Monday, March 19, 2012

Mark Sampson's Off Book

It's one thing for your publisher to go out of business just after your first novel comes out. It's quite another for them to screw up the production so much it grievously mars the work itself. I'm not sure how much of the former had to do with the many problems of the latter -- the repeating words, the missing paragraph separations, the typos, the indent adventures, the text packed like plasticine in a matchbox -- and how much had to do with an endemic lack of care which led to their demise, but the result must have had the author spitting and fuming.

Mark Sampson's Off Book (2007) tells a familiar story: boy grows up with artistic aspirations (playwright), learns of his own naivety through university, gets first job where he learns how many businesses conduct themselves (computer programmer facilitating advertising horseshit for a boss living the high life of nepotism and mid-day golf), and eventual plot (with the only worker on his side) to thwart the aspirations of the business.

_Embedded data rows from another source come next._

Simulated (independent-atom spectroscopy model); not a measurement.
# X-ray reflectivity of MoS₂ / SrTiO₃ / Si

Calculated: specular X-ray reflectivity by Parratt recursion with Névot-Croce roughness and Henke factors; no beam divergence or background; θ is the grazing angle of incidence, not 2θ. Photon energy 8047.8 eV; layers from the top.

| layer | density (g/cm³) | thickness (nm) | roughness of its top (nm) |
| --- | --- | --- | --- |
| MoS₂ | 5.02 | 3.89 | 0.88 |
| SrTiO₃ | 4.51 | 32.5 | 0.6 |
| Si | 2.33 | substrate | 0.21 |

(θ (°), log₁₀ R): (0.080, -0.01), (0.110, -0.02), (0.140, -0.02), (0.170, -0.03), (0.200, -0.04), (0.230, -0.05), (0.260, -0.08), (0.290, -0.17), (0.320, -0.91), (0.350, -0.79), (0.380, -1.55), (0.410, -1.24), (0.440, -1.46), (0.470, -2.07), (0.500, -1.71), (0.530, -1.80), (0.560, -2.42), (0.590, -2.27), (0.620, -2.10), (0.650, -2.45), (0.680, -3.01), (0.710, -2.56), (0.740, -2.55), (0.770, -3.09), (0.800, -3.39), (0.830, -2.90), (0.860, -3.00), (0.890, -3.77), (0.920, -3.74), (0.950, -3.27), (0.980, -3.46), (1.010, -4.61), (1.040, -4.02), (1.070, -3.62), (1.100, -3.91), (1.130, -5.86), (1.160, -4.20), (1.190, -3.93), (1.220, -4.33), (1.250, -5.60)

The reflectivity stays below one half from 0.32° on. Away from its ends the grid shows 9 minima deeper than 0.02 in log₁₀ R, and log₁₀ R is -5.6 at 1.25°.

What makes Sampson's book stand out from many of those growing-up narratives is the attention to character. The protagonist (Cameron), co-worker Pauline, first girlfriend Eve, and mentor-playwright Richard are all thoughtfully and idiosyncratically drawn, and that makes the reader not only care about their unpredictable journey, but invest in the dialogue with a focussed edge. And this is the biggest problem (aside from the publisher's, that is): Sampson's facility for character motivation and colour doesn't need so much of the extraneous internal justification and repetition. The hoary "show, don't tell" is, in this case, appropriate. As a first-time novelist, I assume this is perhaps a common tactic, the feeling that one must finish every cross-seam for the reader.

But, again, the prevailing negative here is the publisher's ineptitude. Unfortunately and perversely, it gets worse during the novel's climactic scene, culminating, during the penultimate, dramatic conversation, with the dialogue tag, "Cameroon said". Apparently, an African country slipped into the testy, closed-room meeting at the eleventh hour.

I understand Sampson has another novel finished, and is looking for another publisher. Perhaps the situation should be reversed: a lot of publishers should be out of work, sending out their ads for years trying to get a single prospective author to bite.